One Year of Yoga Stats:
Pounds Lost: 0!! (Life happens. Cookies happen. What are you going to do? At least in yoga no one cares about your muffin top.)
Yoga pants purchased: 10 pairs, at least?!
Yoga/Fandom-based Blog Posts Written: 105!!
Body parts with substantially less pain: Back, Neck, Knees, Ankles, Hips
Body parts with more tangible muscle: Arms, Legs
Animals with whom I have done yoga: Cows, Pigeons, Cats, Stone dogs
Times I have drawn pictures of myself doing yoga instead of doing the dishes: Dozens and dozens
Places I have been Upside Down: Air BnB house, various trees, my front door
Place most often used to practice Tree Pose: Every bathroom in the local area while waiting for my kids
Most Important Life Lesson: Life, like yoga, is a non-zero-sum game. Treat it as such.
Happy yogaversary to me…happy yogaversary to me… happy yogaversary to me and anyone else who happened to start their yoga practice on June 12! Happy yogaversary to me!

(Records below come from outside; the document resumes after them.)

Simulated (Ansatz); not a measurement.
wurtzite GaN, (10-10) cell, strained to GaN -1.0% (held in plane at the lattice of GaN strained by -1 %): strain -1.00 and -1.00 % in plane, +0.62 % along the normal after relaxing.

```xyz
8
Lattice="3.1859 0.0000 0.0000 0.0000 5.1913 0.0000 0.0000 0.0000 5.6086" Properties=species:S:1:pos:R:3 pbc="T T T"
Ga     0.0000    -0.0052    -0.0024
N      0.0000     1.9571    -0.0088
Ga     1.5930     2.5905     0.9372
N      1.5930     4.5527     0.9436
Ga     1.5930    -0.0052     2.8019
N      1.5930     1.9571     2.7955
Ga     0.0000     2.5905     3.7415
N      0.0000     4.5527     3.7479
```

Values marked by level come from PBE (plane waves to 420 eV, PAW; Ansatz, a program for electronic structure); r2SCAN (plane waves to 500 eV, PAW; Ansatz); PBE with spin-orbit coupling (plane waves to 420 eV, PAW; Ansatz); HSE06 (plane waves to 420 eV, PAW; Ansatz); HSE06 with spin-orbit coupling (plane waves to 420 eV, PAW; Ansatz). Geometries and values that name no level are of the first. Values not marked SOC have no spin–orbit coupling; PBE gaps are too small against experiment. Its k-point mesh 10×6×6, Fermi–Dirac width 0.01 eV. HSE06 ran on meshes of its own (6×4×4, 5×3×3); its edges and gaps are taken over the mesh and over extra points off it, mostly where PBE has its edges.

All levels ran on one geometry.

That’s right, today marks one year since I started my yoga practice in earnest. (That’s not counting a few one-off classes I took here and there over the years.) That makes it a year and two days since I had felt so crushed by stress that my teeth were chattering with the strain of keeping it together. It was at that point, while sitting around a campfire, that a good friend recommended I try yoga class at a local studio. Serendipitously, there was a gentle yoga class starting there within days.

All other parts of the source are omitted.